Now that One Laptop Per Child has started Give One Get One XO sales, its time to revisit the cost of the XO-1 laptop. According to OLPC, its $200 just for the laptop, if you buy at least 10,000. Now that doesn't even come close to the Total Cost of Ownership, which is upwards of $1,000 per laptop when implementation and maintenance costs are added in.
But for argument's sake, let's go back to the base $200 laptop price. And let's take Sumner Lemon's example of Indonesia, one of the world's largest developing countries with a population of 235 million:
Indonesia has around 40 million students and buying all of them a laptop priced at $200 would cost $8 billion, a sum that is 3.3 times larger than the money set aside for Indonesia's mandatory 12-year education program in the government's 2007 budget.Now Indonesia is not alone in facing astronomical laptop costs when looking at a one-to-one distribution model when barely having a budget for current educational expenditures. So how can there be one learning laptop per child in such a populous country?
On this, I suggest that OLPC look to the wisdom of Intel's World Ahead program staff. Leighton Phillips, manager of Intel's World Ahead Program in Asia, introduced a simple, but effective idea to Sumner:
One possible solution is a monthly payment program where parents pay for subsidized laptops in installments over the school year. But families in developing countries are generally poorer than in other countries-- Indonesia's 2006 per-capita GDP was $3,900 compared to $43,800 in the U.S.-- and that calls for creative financing programs to cover the cost of the computers.Or imagine an alternate Give One Get One program. A global G25%G1 if you will, where relatively wealthy buyers of XO-1 laptops in the developed world pay a 25% mark-up on $200 laptops, with that $50 premium going to subsidize an Indonesian family's purchase of an XO on a payment plan.
"There are potential subsidies and there are different ways this is happening; some of it can be government-led, some of it can be corporate-led," Phillips said. With subsidized laptop programs, families could be asked to pay $10 per month in addition to existing tuition fees and receive a computer.

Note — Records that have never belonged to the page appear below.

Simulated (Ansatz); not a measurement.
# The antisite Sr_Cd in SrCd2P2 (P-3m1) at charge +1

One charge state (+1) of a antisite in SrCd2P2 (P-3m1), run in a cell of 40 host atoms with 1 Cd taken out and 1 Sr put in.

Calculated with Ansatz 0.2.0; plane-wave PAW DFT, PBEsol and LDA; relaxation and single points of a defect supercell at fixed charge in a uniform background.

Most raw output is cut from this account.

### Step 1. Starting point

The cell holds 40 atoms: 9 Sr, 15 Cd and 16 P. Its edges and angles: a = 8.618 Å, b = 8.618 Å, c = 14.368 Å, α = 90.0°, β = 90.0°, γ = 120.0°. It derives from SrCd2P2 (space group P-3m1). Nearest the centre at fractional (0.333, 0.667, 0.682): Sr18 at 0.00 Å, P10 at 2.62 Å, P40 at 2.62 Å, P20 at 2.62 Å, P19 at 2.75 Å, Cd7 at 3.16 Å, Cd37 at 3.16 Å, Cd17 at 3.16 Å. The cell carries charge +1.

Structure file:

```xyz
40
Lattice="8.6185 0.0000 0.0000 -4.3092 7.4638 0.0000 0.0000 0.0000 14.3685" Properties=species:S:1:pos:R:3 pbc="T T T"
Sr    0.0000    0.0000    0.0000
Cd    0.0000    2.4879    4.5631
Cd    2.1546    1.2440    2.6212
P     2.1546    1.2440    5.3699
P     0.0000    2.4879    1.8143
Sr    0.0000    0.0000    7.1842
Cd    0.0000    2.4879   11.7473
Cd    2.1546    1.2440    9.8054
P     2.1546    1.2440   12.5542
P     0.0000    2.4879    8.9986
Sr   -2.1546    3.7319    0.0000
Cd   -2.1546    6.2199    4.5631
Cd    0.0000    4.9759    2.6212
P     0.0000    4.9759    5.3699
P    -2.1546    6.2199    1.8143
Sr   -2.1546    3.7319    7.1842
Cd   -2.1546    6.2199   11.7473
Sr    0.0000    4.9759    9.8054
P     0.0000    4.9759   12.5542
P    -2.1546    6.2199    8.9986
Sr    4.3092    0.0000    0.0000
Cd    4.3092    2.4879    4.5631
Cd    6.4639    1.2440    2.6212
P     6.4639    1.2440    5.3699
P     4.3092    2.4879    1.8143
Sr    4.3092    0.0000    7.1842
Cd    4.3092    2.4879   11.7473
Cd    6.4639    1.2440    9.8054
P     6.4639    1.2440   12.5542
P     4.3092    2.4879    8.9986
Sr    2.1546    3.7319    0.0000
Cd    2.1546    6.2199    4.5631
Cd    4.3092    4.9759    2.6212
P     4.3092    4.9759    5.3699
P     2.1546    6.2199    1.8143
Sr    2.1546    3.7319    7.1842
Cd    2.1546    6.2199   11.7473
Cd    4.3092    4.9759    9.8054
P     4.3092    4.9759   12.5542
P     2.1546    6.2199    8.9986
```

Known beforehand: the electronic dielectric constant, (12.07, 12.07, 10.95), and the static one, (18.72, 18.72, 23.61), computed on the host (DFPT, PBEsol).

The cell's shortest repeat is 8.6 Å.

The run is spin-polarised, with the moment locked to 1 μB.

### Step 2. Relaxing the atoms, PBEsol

No, it's not a pretty as G1G1, but at the same time it could be significantly more effective. There would be exponentially more buyers of XO laptops and selling them in the developing world too can reduce unintended G1G1 consequences.
If XO's are given out free, there would be a propensity for recipients to waste computers - they expect they can just ask for another if the first one is lost or damaged or they could sell them for quick cash. But with a $10 per month payment plan for a $150 laptop, the XO would have a real value, yet only up to $250, which isn't enough price disparity to cause eBay XO sales to American buyers.
Now that would mean One Laptop Per Child would be expected to come up with a maintenance plan better than Humpty Dumpty on a million unit scale. In addition, there will need to be a cultural integration program for parents who've never seen a computer, much less the Internet.
Last but not least, they are also going to want proof that their child can "learn learning" more effectively with an XO vs. a Classmate, Eee PC, or a similar investment in One Teacher Per School.
My hope: OLPC's punt to the pilots develops all three.